The real shock value of Stage Fright isn’t in Slate’s bits about “being born with the horniness of a 57-year-old divorcee,” or jokes of the like, though. It’s in the real suffering barely concealed behind her twinkling eyes and wide smile as she talks about her loneliness, anxiety, and depression. There’s a sense of desperation in her voice like these are things she’s kept to herself for years that she finally needs to release, but the only way she knows how to communicate them is through comedy. Stage Fright is perhaps the most intimate comedy special Netflix has ever released, and Slate’s message is loud and clear: she wants to be taken more seriously now, not just by her audience, but by herself, too. 

Photo credit: Bustle

Stage Fright feels like uncharted territory in a sea of comedy specials that are purely stand-up routines. For once, the viewer gets a look into the comic’s personal life, and in the case of Slate, the tortured soul behind the boisterous comedienne is revealed. Sandwiched between bits from Slate’s show at New York’s Gramercy Theatre are interviews between her and her family members. She chats with her sisters about their childhood and leafs through her old diaries, reminiscing about embarrassing memories from her youth that she doesn’t seem to have totally gotten over. She raids her grandmother’s wardrobe, then proceeds to play dress-up, twirling around in various gowns like an overgrown child while her mother and grandmother tell her how well each dress suits her.

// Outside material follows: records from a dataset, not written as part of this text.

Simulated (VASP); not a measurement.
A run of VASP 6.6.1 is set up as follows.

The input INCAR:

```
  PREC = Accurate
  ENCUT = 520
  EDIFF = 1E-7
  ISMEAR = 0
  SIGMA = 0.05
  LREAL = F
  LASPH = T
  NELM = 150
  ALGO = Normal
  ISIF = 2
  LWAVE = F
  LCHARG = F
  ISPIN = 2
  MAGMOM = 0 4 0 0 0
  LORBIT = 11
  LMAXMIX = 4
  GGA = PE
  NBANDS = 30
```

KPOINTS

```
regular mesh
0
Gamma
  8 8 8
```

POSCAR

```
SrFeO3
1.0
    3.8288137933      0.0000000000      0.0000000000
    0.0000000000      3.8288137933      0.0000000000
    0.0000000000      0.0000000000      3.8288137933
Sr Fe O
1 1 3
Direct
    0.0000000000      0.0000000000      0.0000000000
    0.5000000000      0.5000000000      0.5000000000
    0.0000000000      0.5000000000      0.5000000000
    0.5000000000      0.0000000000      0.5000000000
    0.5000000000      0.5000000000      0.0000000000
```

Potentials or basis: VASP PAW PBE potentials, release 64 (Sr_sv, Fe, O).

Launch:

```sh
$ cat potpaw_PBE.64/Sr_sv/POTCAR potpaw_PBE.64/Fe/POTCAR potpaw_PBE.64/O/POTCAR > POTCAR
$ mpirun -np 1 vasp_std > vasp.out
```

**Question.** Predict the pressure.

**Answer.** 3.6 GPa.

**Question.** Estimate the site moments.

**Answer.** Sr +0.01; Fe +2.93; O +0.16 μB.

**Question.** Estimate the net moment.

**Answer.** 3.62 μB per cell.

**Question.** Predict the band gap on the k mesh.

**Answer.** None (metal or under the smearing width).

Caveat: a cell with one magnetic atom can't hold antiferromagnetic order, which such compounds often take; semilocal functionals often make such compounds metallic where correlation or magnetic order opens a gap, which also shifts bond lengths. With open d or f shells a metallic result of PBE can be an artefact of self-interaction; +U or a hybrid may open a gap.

These scenes dominate the special so much that Jenny’s stand-up almost feels secondary. But that works because Jenny Slate the human being is much more interesting than Jenny Slate the stand-up comedian, as anyone who’s ever seen her in a late-night T.V. interview can attest. 

Slate seems more comfortable with herself than ever before, or at least she’s trying to be. Her beginnings as the ditzy girl on SNL who got fired for dropping the f-bomb on air have long been forgotten, and she’s no longer overcompensating (for a lack of confidence, perhaps) by putting on a ridiculous Valley girl accent as she did in The Kroll Show. In recent years, she’s become an indie film darling with leading roles in Obvious Child and Landline. It’s an image she seems to want to solidify with Stage Fright, perhaps because she relates more to these films’ fictional characters, with their difficulties transitioning to adulthood and relationship problems. 

Though Slate’s not entirely at ease with herself (as is made clear by the very title of the special), it seems she’s arrived at the realization that all Jenny Slate fans have known from the start: that she’s funniest when she’s just being herself.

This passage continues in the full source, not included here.